That said, running a weekly high level campaign would be damn hard for me (at least right now, with two young kids, the day job and the freelance stuff). Doing the same in 4E would be considerably easier.

Honestly though, I'm willing to put in the prep time to make this work if we can get the game running smoothly at the table, and everyone has fun. If I put in 6-10 hours of prep time, and everyone walks away frustrated, well, that's just not fun.

My problems with 3.5 high-level play are two-fold:

1. "Instead of just giving you treasure, here's 20,000 gold pieces. Buy whatever you can afford." As a rogue, I needed more specific gear than usual to stay viable at high-levels: concealment to avoid getting hit (because your AC doesn't mean jack), item powers to sneak attack all the undead/golems/etc., the usual stat-boosting items, and a variety of scrolls/magic items to UMD with. I've spent 5-6 hours preparing the items for one high-level PC and still be scared wondering if I had missed something vital.

2. "You didn't cast Protection From Evil before you entered? Your warblade is possessed, turns around, and slaughters the rogue before he can blink." We had one prepared; we had just forgotten, in the preparation morass, to cast it; as a result, one PC was put out of commission & another PC was killed outright before the first round of combat. We had to cast 4-6 buffs before entering the dungeon to be effective, and woe on the party that chooses the wrong spells or (heaven forbid) has an absent-minded player on the wizard.

The end result? We trounced a cult boss with relative ease when we prepared for him ahead of time, but a lone ice devil random encounter that surprised us (no anti-devil spells, no frost resist spells, no holy weapons) nearly killed the entire party.

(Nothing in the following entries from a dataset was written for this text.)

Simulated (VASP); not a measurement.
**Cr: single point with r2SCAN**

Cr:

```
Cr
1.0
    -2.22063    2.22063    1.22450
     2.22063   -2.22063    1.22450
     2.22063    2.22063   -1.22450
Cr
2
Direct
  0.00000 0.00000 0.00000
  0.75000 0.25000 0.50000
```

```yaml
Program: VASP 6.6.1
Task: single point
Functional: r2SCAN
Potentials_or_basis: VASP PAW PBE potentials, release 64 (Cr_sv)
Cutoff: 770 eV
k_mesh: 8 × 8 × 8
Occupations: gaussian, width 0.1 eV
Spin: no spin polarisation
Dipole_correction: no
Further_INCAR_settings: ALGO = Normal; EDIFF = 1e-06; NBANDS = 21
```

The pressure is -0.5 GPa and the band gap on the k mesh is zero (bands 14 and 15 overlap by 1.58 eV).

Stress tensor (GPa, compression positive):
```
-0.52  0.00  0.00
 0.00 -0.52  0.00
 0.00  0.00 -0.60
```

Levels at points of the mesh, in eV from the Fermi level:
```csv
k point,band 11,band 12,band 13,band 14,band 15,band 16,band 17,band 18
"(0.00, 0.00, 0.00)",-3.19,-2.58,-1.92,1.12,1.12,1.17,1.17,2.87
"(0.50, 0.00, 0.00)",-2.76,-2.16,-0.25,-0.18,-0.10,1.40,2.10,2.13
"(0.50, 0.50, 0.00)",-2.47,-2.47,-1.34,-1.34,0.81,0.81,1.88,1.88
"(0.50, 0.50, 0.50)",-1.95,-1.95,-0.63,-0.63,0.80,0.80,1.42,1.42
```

"Instead of just giving you treasure, here's 20,000 gold pieces"

I think this has been an overall problem in 3e to some extent. By finally providing actual item creation rules the players are implicitly encouraged to produce the equipment they need, especially when you consider the interplay of feats.

How many times have we heard variants of "that's a wicked cool magical spear but all of my feats are in bastard sword. How much can I get for it" quickly followed by "who can I get to further enchant my bastard sword". :)

I think it falls to the DM to counteract that a little bit. If you've got a high level rogue in the party, put in some treasure specifically for him. If your big fighter uses a bastard sword, but the enemy is using a wicked cool spear, change it to a bastard sword. :)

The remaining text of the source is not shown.